Low tide Mark
If any of you could ever be bothered to look in the Oxford English Dictionary, you may know that there is a verb which means”to emit gas from ones anus”. In other words, it is now entirely respectable to fart in public. In pursuit of respectability, I have become an expert in this area and am proud of my achievements in this gaseous and underrated sport, or perhaps pastime might be more accurate,?
We had lunched well at the Crown Inn at Chiddingfold with Mr and Mrs Clipboard, that is the rather lovely Ashley and the rather less lovely Mark, and to a man (and a woman) we had decided on the lamb shank. Lamb often has the most peculiar gaseous effect on my bowels. I have this wonderful ability to be able to clear vast areas with just a single toot.
Over lunch, discussions were centred on Cuba. We have been lucky enough to spend 10 days in Havana, and the Clipboards were keen to garner some information before their first visit shortly. After the negotiation about how many and what marque (Mark or marque; did you see what I did there?) of cigar he should bring back for me, the usual reminiscences began. The wonderful Ashley talked us through an event that happened a few years ago at a restaurant in the south of France. Restaurants down there tend to be much more doggy friendly than in the UK, flouting all manner of silly health and safety rules that are rigorously enforced here. Ashley had a furry handbag and had placed it under the table during lunch. The waiter appeared a few moments later with a bowl of water, mistaking said handbag for one of those annoying silly little dogs that the French love so much. You know the sort of things, not enough meat for a decent sandwich.

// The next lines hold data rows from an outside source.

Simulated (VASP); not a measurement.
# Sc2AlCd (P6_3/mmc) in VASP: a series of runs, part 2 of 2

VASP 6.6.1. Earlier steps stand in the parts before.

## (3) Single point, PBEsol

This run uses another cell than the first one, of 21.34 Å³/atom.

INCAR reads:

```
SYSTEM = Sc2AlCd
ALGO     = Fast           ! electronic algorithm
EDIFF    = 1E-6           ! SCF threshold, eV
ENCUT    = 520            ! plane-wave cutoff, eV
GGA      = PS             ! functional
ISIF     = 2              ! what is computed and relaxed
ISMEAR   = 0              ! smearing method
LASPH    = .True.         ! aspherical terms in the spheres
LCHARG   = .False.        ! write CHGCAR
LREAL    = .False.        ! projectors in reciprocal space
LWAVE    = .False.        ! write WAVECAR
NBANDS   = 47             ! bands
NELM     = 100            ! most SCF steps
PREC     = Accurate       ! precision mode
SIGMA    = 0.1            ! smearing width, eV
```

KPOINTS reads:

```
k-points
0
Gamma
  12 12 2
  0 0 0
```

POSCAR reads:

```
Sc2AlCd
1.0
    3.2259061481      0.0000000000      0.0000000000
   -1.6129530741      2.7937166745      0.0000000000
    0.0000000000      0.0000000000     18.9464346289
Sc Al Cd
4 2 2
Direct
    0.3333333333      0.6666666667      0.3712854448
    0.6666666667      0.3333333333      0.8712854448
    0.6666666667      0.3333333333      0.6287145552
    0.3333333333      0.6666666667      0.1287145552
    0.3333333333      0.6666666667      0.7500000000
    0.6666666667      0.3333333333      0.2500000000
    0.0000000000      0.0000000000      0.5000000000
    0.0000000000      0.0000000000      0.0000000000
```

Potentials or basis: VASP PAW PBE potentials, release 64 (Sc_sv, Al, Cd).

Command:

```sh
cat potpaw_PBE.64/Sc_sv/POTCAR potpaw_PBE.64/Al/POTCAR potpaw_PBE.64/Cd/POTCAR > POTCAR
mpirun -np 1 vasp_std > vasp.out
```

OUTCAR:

Almost inevitably there was talk of the 5:2 diet. I say inevitable because contented Currencies Direct client Mr Clipboard has rather to many pages on his clipboard if you get my drift, and the gloriously slim Ashley is understandably concerned about living with a fat blob. The results of a (less than keen) adherence to it were plain to see as I now resemble a whippet compared to the shape I was when I left France in October. Mr Clipboard is less than enthusiastic about commencing such a regime and suggested that perhaps he should start on. 6:1. He said that a friend had tried it but it did not work, but when pressed about what happened, said he suspected that his friends interpretation of the diet was to have five drinks and then use two fingers down the throat to throw up.
Before lunch, we had ventured over to Elmer Sands to see what, if any, effect the recent storms had wreaked on the coastline and I have to say it was quite shocking with over 30 metres of land eroded in places, despite the huge mounds of rocks places below the low tide mark, presumably to impede the action of the sea.
Tonight we are scheduled to go to a Thai restaurant in Storrington early doors. I think it is called 13 Church Street, but I am not sure how we are going to find it. We are meeting up with old pal and mover and shaker in the fascinating works of dolls houses and teddy bears. He is the publisher of that must have publication Dolls House World and some monthly magazine about Teddy Bears. And he will be getting his customary hard time about not having a proper job.
Chris France
@Valbonne_News
If the dictionary includes a word,
You can do it in public I’ve heard.
This is one trend I’d buck,
Coz it’s also got f==k
Sha++ing and wan+ing and turd !!!
Sounds like a dogger’s charter to me !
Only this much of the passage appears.